You are viewing a plain text version of this content. The canonical link for it is here.
Posted to dev@tinkerpop.apache.org by Stephen Mallette <sp...@gmail.com> on 2016/10/28 18:43:02 UTC

[DISCUSS] Speeding up the build - spark-gremlin

I've done a few runs of our coverage reports this morning with different
configurations trying to analyze the effect spark-gremlin has on our test
coverage. Why spark-gremlin? Because it takes about 50% of our build time
right now and, as such, seemed like a good place to start thinking about
how to make improvements to test performance. I didn't not run "integration
tests" in any of my analysis, as I'm mostly interested in figuring out how
to make "unit tests" faster without losing basic coverage there.

Some things I noted:

+ spark-gremlin unit tests offer good coverage of spark-gremlin itself at
about 72% line coverage and 76% branch coverage
+ the tests on spark-gremlin only add about 3% more branch coverage and 2%
more line coverage to gremlin-core. I'm not sure what I expected to find,
but that seems pretty small to me.
+ Removing the groovy or java "process suite" makes almost no difference in
coverage - less than 1%
+ The longest run tests are the spark "io" tests,
SparkGraphComputerProcessTest and SparkGraphComputerGroovyProcessTest.
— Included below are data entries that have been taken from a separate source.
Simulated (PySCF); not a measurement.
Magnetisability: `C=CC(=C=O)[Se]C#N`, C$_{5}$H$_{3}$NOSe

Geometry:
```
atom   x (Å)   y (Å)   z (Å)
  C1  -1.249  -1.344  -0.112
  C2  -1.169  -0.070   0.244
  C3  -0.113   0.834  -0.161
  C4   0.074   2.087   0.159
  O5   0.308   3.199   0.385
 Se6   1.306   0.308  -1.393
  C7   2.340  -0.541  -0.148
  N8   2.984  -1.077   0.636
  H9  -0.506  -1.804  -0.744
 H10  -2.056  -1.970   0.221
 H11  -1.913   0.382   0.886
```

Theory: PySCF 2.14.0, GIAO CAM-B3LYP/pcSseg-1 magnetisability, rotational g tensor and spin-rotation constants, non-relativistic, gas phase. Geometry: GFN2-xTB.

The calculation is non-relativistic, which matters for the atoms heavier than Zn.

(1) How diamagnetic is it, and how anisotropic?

Marko, I think you would be best to speak to the implications of this
suggestion, but if we make these longer run tests in gremlin-spark into
integration tests we cut the speed of the build by roughly 40%. If we do
that we sacrifice the minimal coverage we get in gremlin-core and our
overall coverage of spark-gremlin drops by only 3% on lines of code and
about 7% on branch coverage, so there is not a lot of loss there.

If a change goes into gremlin-core, then it would be smart to run: "mvn
clean install && mvn verify -pl gremlin-spark
-DskipIntegrationTests=false". we would look to catch that in pull requests
during code review.

If we go with this approach, I could do some further analysis on
spark-gremlin and determine if some new tests could be added to gain back
the lost coverage via unit tests (that I presume will require mocking) so
that we can get those few percentage points back (and maybe more).

Anyway, I'll assume lazy consensus on this in 72 hours (Monday, October 31,
2016, 2:30pm) and move forward if there are no objections.

Re: [DISCUSS] Speeding up the build - spark-gremlin

Posted by Stephen Mallette <sp...@gmail.com>.
Just wanted to point out that this change has been implemented and simple
"mvn clean install" runs are much faster for it. I'll keep looking for
additional changes we can make, but the build time is semi-reasonably now
on my system. It would be nice to be solidly in that 10-15 minute spot
without appreciable loss of coverage, so I'll see what else might be done
to get us there.

On Fri, Oct 28, 2016 at 2:43 PM, Stephen Mallette <sp...@gmail.com>
wrote:

> I've done a few runs of our coverage reports this morning with different
> configurations trying to analyze the effect spark-gremlin has on our test
> coverage. Why spark-gremlin? Because it takes about 50% of our build time
> right now and, as such, seemed like a good place to start thinking about
> how to make improvements to test performance. I didn't not run "integration
> tests" in any of my analysis, as I'm mostly interested in figuring out how
> to make "unit tests" faster without losing basic coverage there.
>
> Some things I noted:
>
> + spark-gremlin unit tests offer good coverage of spark-gremlin itself at
> about 72% line coverage and 76% branch coverage
> + the tests on spark-gremlin only add about 3% more branch coverage and 2%
> more line coverage to gremlin-core. I'm not sure what I expected to find,
> but that seems pretty small to me.
> + Removing the groovy or java "process suite" makes almost no difference
> in coverage - less than 1%
> + The longest run tests are the spark "io" tests,
> SparkGraphComputerProcessTest and SparkGraphComputerGroovyProcessTest.
>
> Marko, I think you would be best to speak to the implications of this
> suggestion, but if we make these longer run tests in gremlin-spark into
> integration tests we cut the speed of the build by roughly 40%. If we do
> that we sacrifice the minimal coverage we get in gremlin-core and our
> overall coverage of spark-gremlin drops by only 3% on lines of code and
> about 7% on branch coverage, so there is not a lot of loss there.
>
> If a change goes into gremlin-core, then it would be smart to run: "mvn
> clean install && mvn verify -pl gremlin-spark
> -DskipIntegrationTests=false". we would look to catch that in pull requests
> during code review.
>
> If we go with this approach, I could do some further analysis on
> spark-gremlin and determine if some new tests could be added to gain back
> the lost coverage via unit tests (that I presume will require mocking) so
> that we can get those few percentage points back (and maybe more).
>
> Anyway, I'll assume lazy consensus on this in 72 hours (Monday, October
> 31, 2016, 2:30pm) and move forward if there are no objections.
>
>
>
>
>
>